BRINGING the Jamaican sunshine with him, reggae legend Toots Hibbert lit up the O2 Academy tonight. The sun shines on the righteous and Toots has more than paid his dues.

At 76, he can still work the crowd like a man a quarter of his age. His fully-committed performances are the stuff of legend and the reason why the Bournemouth audience is in high spirits for a Sunday night.

“Tonight. You are the pupil and I am the teacher,” he burred as he walked out on stage.

Toots and the band have a wealth of prime cuts to call on from over 50 years in the business. One of the true architects of reggae - indeed, the Maytals' 1968 single Do the Reggay is widely credited with giving the genre its name (as a band member tells us).

The set-list is peppered with these big hits as you’d expect, but there’s also time for the slower numbers like Take Me Home, Country Roads and a glorious diversion into gospel. The soaring ceiling of the former opera house providing the perfect backdrop to these spiritual moments.

This more thoughtful, slow-burn approach makes the audience even more excited when Toots unleashes Sweet and Dandy, Louie Louie and Funky Kingston. When these come, they hit hard and the dancefloor descends into a skanking free-for-all of ageing skinheads, students and the casual observer.

“You want it?” he goads the crowd.

Hands are now ecstatically pumping the air and Toots is in full control. Everyone moves along to Pressure Drop and Monkey Man, while the band throw bottles of water out to the sweaty crowd.

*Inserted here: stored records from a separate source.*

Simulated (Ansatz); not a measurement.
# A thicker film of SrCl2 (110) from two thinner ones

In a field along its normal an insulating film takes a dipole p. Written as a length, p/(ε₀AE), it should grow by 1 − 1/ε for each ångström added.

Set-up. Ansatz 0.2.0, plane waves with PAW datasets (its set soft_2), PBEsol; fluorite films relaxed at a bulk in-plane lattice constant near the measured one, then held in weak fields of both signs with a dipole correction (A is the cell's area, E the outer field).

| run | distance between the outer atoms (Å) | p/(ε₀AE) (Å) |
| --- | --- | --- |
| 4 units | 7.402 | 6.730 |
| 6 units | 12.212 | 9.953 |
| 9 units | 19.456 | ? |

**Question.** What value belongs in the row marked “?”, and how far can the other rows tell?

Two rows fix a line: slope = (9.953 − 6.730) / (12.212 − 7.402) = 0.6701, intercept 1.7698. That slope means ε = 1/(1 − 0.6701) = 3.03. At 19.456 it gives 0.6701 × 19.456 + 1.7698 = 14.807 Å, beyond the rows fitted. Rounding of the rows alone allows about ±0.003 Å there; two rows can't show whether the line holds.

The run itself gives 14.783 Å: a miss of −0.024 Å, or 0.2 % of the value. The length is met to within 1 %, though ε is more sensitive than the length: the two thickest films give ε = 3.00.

“The management have said we must stop, but we say no,” beams Toots as he returns for the encore.

It can only end with 54-46 Was My Number and that irresistible bassline vibrating through the fabric of the very building. There follows a flowing jam session that promises to extend the show long into the night.

Like a reggae Ken Dodd, Toots will keep performing until the last audience member has stopped dancing. Tonight is indeed a lesson in reggae.

Pure happiness is delivered raw to the bone and served from the man who invented it. Everything is right in the world after an evening with Toots and The Maytals.